Operator: [Operator Instructions] And next, we’ll go to Tim Rezvan from KeyBanc Capital. Please go ahead, Tim.
Timothy Rezvan: Good morning, folks. When we spoke recently, I know you all said you would balance repurchases against your ability to sort of, find more inventory. So I was just kind of curious, you have line of sight last year on that $40 million to $50 million. How does the ground game look today? Are you opportunistically — I guess, are you confident you can add more? And I’m just trying to think as you look, are you agnostic to oil versus gas? Are you kind of focused on one area right now? Thanks.
Michael Hodges: Tim, this is Michael. Great question. So I think as we look into 2024, the strategy really remains the same. So we’ve said last year that we’re going to return substantially all of our free cash flow back to shareholders after discretionary acreage acquisitions. That’s really a similar strategy this year, we’re going to be opportunistic. There’s still opportunities that we like out there, it’s certainly getting more competitive as the basin has gained more attention. But as we look at the opportunity to generate the highest rates of return with our free cash flow, there’s two particular categories that always rise to the top of that list; and those are our shares, and it’s also our opportunity to grab future locations.

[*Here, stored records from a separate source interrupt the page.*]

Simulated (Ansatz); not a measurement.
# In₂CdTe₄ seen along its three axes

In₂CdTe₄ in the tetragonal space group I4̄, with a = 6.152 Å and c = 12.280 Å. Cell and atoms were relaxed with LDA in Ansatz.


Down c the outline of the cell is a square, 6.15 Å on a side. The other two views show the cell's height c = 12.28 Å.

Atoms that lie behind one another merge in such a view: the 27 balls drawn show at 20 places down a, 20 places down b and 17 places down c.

So we’re not guiding to it this year, it’s something that we’re always focused on. We do think that it’s a tremendous value back to the company when we can add those types of locations. So at the point that we have line of sight will certainly update the market, it’s not programmatic and so we don’t provide that guidance this morning but we’re still very focused on it. And I think we’re optimistic that we can have similar levels of success. If that’s not the case, our equity — we feel like it’s a great place to spend money, so we’ll continue to go there as well.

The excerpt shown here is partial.